Celeste launched her own club night shortly after moving to the city. Housework, which she set up in 2010 with fellow DJs Gramrcy and Golesworthy, was set up with the intention of bringing DJs to Bristol who hadn't played there so frequently. This saw bookings for Call Super, Telephones, and Jane Fitz among others, while the group have recently brought the night to Berlin, where three of the core team are now based, for a residents-focused session at intimate venue Sameheads.

Her move to Berlin last year, she confesses, could have come at a better time though, as she sinks into juggling the role of label owner and busy DJ with day-to-day life, as well as fully settling into a new city. "As much as I love Berlin and I feel a little bit guilty for maybe not trying more," she admits. "I just don't have time to do gigs, make music, write emails (which actually takes up half of my week), sort out label matters, buy music, dig for records, exercise, eat well , and go out just to be social."
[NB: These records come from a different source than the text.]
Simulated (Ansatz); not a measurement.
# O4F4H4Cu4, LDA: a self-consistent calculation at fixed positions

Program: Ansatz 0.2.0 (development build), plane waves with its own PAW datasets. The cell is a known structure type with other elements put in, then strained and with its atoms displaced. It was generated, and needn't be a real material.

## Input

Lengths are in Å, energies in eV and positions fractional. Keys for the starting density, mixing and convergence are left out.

She admits that leaving Bristol perhaps made her appreciate its charms even more. "I have loads of friends there where if I go away touring for three weeks, I don't necessarily have to feel guilty for not making more of an effort because they'll always be there," she tells me. As a DJ, producer and label owner, Celeste jokes, she's left with a skewed full-time job "where you can be lazy at weird hours of the day, but there isn't actually any time to do that in the end." While she's not finding the added task of running Peach Discs too straining just yet, she signs off our chat with a knowing sigh, having reeled off the demands of an average week: "It all takes up time—everything just takes loads of time."

Shanti Celeste's first Peach Discs release, Untitled, is out now.